In 2011, the campus was granted accreditation by WASC.
In 2014, the School of Engineering received an ABET accreditation for the Mechanical Engineering, Environmental Engineering, and Materials Science and Engineering programs.



> Campus


The campus is bounded by Lake Yosemite on one side, and two irrigation canals run through the campus. The campus master plan was developed by Skidmore, Owings & Merrill, its initial infrastructure by Arup, and its first buildings were designed by Skidmore, Owings & Merrill, Thomas Hacker and Associates, and EHDD Architecture. The library and central power plant have been classified as Leadership in Energy and Environmental Design Gold structures in terms of their high energy efficiency and low environmental impact.

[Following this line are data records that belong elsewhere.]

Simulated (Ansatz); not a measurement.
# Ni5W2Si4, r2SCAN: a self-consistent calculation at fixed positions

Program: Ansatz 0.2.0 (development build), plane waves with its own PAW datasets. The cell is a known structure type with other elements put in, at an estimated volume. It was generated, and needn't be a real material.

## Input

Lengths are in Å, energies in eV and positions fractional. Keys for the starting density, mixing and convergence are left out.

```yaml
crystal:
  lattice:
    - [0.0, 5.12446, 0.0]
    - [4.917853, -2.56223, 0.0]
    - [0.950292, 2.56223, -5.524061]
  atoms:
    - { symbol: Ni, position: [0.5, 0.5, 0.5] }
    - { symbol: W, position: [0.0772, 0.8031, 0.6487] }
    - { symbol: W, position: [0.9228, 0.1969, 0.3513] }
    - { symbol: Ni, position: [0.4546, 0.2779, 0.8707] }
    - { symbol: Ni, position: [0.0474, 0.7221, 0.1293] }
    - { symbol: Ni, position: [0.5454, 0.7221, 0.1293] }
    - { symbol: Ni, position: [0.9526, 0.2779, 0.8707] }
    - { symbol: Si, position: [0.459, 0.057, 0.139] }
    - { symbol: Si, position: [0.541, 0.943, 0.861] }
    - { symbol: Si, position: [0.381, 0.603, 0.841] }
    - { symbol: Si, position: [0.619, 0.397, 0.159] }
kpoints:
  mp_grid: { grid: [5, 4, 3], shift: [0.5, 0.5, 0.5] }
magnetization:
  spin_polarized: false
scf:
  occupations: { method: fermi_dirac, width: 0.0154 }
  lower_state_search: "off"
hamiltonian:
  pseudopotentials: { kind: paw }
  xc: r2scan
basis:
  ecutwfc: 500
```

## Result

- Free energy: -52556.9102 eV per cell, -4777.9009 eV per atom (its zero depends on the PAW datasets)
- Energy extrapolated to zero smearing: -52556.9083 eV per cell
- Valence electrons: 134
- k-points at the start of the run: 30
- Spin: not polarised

The campus is located about seven miles (11 km) north of downtown Merced in the middle of a cattle ranch.
Rather than build on 40 acres (16 ha) of protected land east of Lake Yosemite, where endangered fairy shrimp hatch in vernal pools, the school has built on a 230-acre (93 ha) parcel of grazing land south of campus, under a revised layout. The revised plan covers a total of 810 acres (330 ha) rather than the original 910 acres (370 ha) proposed in 2000. The new design was expected to impact a total of 81 acres (33 ha) of native wetlands in the region compared to the 121 acres (49 ha) forecast in the 2000 footprint.
According to the United States Census Bureau, the University is a census-designated place (CDP) that was uninhabited at the 2010 census and covers an area of 1.126 square miles (2.916 km²), all of it land.




The library was the first building to open on campus. During the Fall 2005 semester, while construction of the Classroom and Science/Engineering buildings was still taking place, all academic courses were conducted in the library. Its official motto is "Not what other research libraries are, what they will be."
The Library building is named after Leo and Dottie Kolligian. Leo served as the Chairman of the UC Board of Regents in 1988 when the Board decided to explore building a 10th campus, in the San Joaquin Valley. The first floor of the library was dedicated by Ed and Jeanne Kashian. The McFadden-Willis Reading Room is located on the fourth floor and named in honor of the McFadden and Willis children by Christine McFadden. The Library also has a technology classroom dedicated by Doris Gonella in honor of her late husband Louis, The Gonella Discovery Room.

The library offers 10 public workstations for students, faculty, staff and visitors to access electronic resources. The library contains more electronic holdings than print holdings, consisting of about 70,000 online journals and 3,965,000 electronic books (including 3,150,000 HathiTrust full-text books), compared to 102,000 print books. In addition, the library provides access to 580 databases.
Kolligian is a Green library and has Gold LEED certification.